We believe it is sufficient to say that if a material misrepresentation is shown to have been relied upon, though blended with other statements which may have partially actuated another's conduct, it is not a defense to then indulge in psychology — to split hairs and attempt a metaphysical division — in order to escape the fraud. At least the question is: Was the statement material? If it were used, though along with other statements, to control Bomar's will and influence his assent, and concurred to that end, it is fraud.
"It may be asserted that any false statement by an authorized agent of a corporation, in regard to the condition of the corporation, or material matters connected therewith, by reason of which subscriptions to the capital stock are obtained, is regarded as a fraudulent representation." Thompson on Corporations, vol. 1, § 715.
If the statement was made as represented, the fact that it was not one literally that $200,000 had been paid "in cash," still, as made, it argues an intention to deceive, as it is clearly a statement implying that cash had been paid.
The appellant suggests an additional reason why the petition failed to exhibit a cause of action; that "it was not charged that the whole amount of the stock had never been actually paid for" — the logic being that the appellee and not appellant was burdened with the statement and proof of such a matter. It is noted that appellant did not present or urge any exception whatever; we are, however, not denying that a petition bad upon general demurrer is not fundamental error, but if our premise is correct that it is deducible from the pleadings that damage or injury is shown at the time appellee was induced to subscribe for stock in a corporation which did not at that time have the assets as represented, we think it is not to be presumed against appellee that appellant had remedied the injury. The fraud was a consummated fact at that time, and the injury was existent at that time as a result of the act. Appellant may say: But did it exist when you filed the bill, or when the cause was tried? The appellant is silent as to any pleading upon this point, and does not show that it remedied the wrong perpetrated as alleged, and the evidence and the record, in sounding it, show to the contrary.
The appellant bonding company, objected to the introduction of the testimony delivered by several witnesses, discussed in this opinion, upon the ground that the same tended to vary the terms of the written contract, and that the contract showed upon its face that it contained all the agreements between the parties, and upon the further ground that said contract provided, as set out previously in this opinion, that no representations or agreements, or conditions, other than those printed in the original contract, should be binding upon the bonding company.
The case of U.S. Gypsum Co. v. Shields, 106 S.W. 726, involved a contract containing the following stipulation:
"It is agreed that this written order and printed terms hereon constitute the entire contract between the parties, and there are no verbal statements or agreements varying the same."
Justice Neill, in that cause, said:
"If a party were denied the right to show facts which prevent a writing from constituting a contract, such a writing would be free from all defenses, and outside of all rules which determine the validity of contracts. * * * The evidence objected to was not introduced for the purpose of varying the terms of the writing sued upon, which it did not tend to do, but to the end of showing that defendant was induced to sign the paper by the fraudulent representations of the plaintiff."
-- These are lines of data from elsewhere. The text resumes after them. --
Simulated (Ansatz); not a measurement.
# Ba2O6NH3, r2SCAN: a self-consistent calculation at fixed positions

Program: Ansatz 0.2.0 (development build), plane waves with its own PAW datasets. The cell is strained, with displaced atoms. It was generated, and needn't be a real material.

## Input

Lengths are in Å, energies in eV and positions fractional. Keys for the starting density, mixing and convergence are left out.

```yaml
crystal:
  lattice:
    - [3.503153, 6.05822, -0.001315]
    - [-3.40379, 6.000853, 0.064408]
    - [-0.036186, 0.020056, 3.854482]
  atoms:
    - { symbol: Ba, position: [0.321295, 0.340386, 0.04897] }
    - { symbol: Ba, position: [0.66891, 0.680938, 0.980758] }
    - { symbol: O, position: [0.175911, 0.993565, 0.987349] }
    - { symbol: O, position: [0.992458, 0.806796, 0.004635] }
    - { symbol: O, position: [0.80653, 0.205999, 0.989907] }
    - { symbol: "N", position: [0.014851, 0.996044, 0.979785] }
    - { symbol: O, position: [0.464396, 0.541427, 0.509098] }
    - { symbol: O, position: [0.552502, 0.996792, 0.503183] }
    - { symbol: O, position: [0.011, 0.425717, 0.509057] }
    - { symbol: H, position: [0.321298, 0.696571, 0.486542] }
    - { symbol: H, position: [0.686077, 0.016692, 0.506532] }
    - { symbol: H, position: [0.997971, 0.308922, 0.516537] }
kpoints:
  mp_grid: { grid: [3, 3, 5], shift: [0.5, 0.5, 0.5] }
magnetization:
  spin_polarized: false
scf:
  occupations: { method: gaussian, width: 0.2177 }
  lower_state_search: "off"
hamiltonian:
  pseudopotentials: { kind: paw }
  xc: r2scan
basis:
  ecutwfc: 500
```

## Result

There are numerous authorities to the effect that if a fraud induces a contract with reference to the inception of the same, even though the fraud varies the terms of the instrument, it is admissible to prove that no contract ever existed. The Shields Case was affirmed by the Supreme Court, 101 Tex. 473, 108 S.W. 1165. However, the specific point was not commented upon. This court is acting upon the presumption that the question was raised in that case, and that our higher tribunal has affirmed the doctrine announced by the Court of Civil Appeals. We can see no difference in the principle between the Gypsum Case and the record here as to the particular question, and believe the analogy to be complete.
In the proceeding in the trial court, R. T. Stuart, who was the dominant spirit of an organization company, constituting a partnership in the promotion of the bonding company, was made a party by the appellee, Bomar, but recovery against Stuart by the former was abandoned. The bonding company, however, obtained a judgment for $500 over and against Stuart, in the event it had to pay the Bomar Judgment, this sum representing the first installment paid by Bomar upon his subscription contract.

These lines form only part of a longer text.